1. Even if the CD-R has been crushed and shattered you could use a modern and cheap microscope to read continuous pits and lands off the disk [0,1]. It would be clear to anyone familiar with information theory how to translate the pits and lands to a series of set of arbitrary symbols which encode data.

2. This data would at first be meaningless. However the mathematical relationships of a simple error correcting code would stand out. This would allow them recover corrupted data. Once the error correcting code was stripped out they have a transcript of the raw data.

3. They would notice a pattern in the data. There would be long high entropy regions and then very short low entropy regions. They would probably notice that some of the low entropy regions had every 8-th bit set to zero (ASCII) and if taken in 8-bit chunks these regions had the roughly the same number of symbols as in the latin alphabet. If they were familiar with English they might quickly decode these regions using letter frequency correspondence with another English text.

4. The high entropy regions would be far harder to decode. However these future archaeologists would be faced with the obvious data patterns of frames of an MP3. Decoding the first MP3 would be a serious project involving many institutions over many years but once it was done it would allow the decoding of all artifacts that use the MP3 and related encoding formats. Possibly someone would find a "rosetta file" [2], a disk that contained both a .wav file and an encoded MP3 of the same song. More likely someone would find an MP3 player and then reverse engineer the decoding algorithm.

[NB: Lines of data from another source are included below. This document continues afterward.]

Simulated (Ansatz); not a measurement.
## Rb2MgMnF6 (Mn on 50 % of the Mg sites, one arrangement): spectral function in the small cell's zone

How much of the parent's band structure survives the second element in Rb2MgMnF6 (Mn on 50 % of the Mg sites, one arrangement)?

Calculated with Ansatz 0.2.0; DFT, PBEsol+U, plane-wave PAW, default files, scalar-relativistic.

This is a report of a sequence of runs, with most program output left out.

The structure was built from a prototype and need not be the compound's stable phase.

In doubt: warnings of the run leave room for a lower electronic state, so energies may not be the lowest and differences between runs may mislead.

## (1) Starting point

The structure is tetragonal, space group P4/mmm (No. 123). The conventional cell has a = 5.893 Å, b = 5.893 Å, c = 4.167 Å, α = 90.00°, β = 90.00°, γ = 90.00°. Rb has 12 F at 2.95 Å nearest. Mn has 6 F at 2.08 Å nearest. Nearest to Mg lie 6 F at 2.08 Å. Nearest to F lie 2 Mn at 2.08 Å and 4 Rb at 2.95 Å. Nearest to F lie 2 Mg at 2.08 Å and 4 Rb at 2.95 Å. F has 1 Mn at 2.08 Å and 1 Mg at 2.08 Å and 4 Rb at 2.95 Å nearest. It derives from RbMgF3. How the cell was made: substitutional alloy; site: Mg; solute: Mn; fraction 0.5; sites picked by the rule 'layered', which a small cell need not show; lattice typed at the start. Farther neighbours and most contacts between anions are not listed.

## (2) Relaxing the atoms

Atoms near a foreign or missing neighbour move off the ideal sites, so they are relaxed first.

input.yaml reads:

[0]: "Being able to see the tracks and bits in a CD-ROM" https://superuser.com/questions/870776/being-able-to-see-the...

[1]: "CD-ROM Under the Microscope" https://www.youtube.com/watch?v=RZUxemOE07Q

[2]: https://en.wikipedia.org/wiki/Rosetta_Stone

2 comments

I mean, archaeology and linguistics have been figuring out ancient languages as an entire field, while determined individual hobbyists are able to reverse engineer unknown file formats.

By which I mean, many file formats are syntactically much simpler and more obviously structured than natural languages. It might take an entire field to reverse engineer weird formats like .DOC once all knowledge gets lost, but I doubt this will be the case for bitmaps or UTF-8 ...

Bitmaps are easy enough, but I wouldn't bet on UTF-8.

And any modern compression is probably right out without technological continuity.

I think if you gave a philologist living in 1880 AD a clay tablet with a binary inscription of a fragment of an English poem encoded UTF-8 they would decode it very quickly.

This is what the philologist would see:

>...ABABABBBABBABAAAABBBBAABAABABBAAAABAAAAAABBABAABABBAABBAAABAAAAAAABAABBBABBBABAAABBABAABABBBAABBAABAAAAAABBAABAAABBAAAABABBABBBAABBAAABBABBABAABABBABBBAABBAABBBAABAAAAAABBBBAABABBABBBBABBBABABAABAAAAAABBBABBBABBABBBBABBBABABABBABBAAABBAABAAAABAAAAAABBAAABAABBAABABAABABBAAAAAABABAABABABAAABBABAAAABBAABABABBBAABAABBAABABAABAABBBABBBAABBAABAAAAAABBAAABAABBBAABAABBABAABABBBAABBABBABABBABBAABABABBBAABAAABAAAAAABBBAAAAABBABAABABBBAAAAABB...

How it would probably go:

1. Hmmmm there are only two symbols A and B, these symbols can't be words since no language has only two words. Thus the words must be made of a string of these symbols.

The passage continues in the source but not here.